Dominic Frisby explains why, despite media claims, the gold price in the last 12 years has actually been quite orderly and why gold is likely to see further pullbacks. However, this is not a reason to abandon your gold bullion investment. Mr Frisby explains that, whilst both the gold and silver price might cause some pain in the short-term, he expects to see them both testing new highs by the end of the year, suggesting now might be a good time to buy gold bullion and invest in silver.
Gold is sticking to the plan
My big theme of the past year has been that gold has been in consolidation mode, and that we would not see new highs before this autumn at the earliest.
Gold made a mini-parabolic move last summer, which coincided with a panic (one of the many) over Greece. It finally spiked in September 2011 to $1,920 an ounce. It then corrected sharply by about 20% to $1,520, with many leveraged players losing their metaphorical shirts.
The move towards $1,920 saw all sorts of mainstream coverage. Yours truly even made it on to BBC Radio 2′s Drivetime show. With the subsequent 20% fall, the clichés were dusted off. Gold, we were told, had ‘lost its lustre’ and the bull market was declared over.
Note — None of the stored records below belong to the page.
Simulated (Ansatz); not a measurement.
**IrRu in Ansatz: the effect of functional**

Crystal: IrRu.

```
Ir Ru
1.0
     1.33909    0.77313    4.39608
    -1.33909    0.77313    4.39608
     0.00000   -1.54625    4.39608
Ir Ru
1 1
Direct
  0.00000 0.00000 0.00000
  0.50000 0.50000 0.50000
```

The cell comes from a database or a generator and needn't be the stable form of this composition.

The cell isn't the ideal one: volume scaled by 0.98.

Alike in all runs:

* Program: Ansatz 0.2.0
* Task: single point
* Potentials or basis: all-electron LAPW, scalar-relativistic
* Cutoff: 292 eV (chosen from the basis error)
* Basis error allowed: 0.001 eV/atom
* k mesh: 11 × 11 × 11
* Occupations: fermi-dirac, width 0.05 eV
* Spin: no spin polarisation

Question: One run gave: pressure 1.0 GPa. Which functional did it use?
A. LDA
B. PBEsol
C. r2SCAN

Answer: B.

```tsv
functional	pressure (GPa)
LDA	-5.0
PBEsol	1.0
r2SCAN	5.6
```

But gold was simply doing what it has repeatedly done since this bull market began. It enjoys a run up, which might last some six or nine months and see gains of as much as 40% or 50%, then it trades sideways for a while, retracing some of the move up and consolidating at these higher prices. The length of the consolidation period usually reflects the magnitude of the previous run up.
You can see this illustrated in the chart below. For all the daily volatility, for all the squabbling, shouting and screaming, gold’s rise over the last 12 years has actually been quite orderly.
The black line marks the upper reaches of gold’s channel. The dotted blue lines show the periods from an intermediate high in gold before it breaks out to a new high. The dotted red lines show the shorter periods from an intermediate high to an intermediate low – which often occurs at the point of a previous high.
Gold’s intermediate-term highs, most of them marked by the black line, have been at $293, $384, $430 and $450, $728, $1,033, $1,225 and $1,920. And each time it makes such a high, we go into consolidation mode – which is where we are now.
However, the period between intermediate-term high and low – as shown by the dotted red lines – is considerably shorter. And the good news is it looks like we’ve made our intermediate-term low now at $1,520.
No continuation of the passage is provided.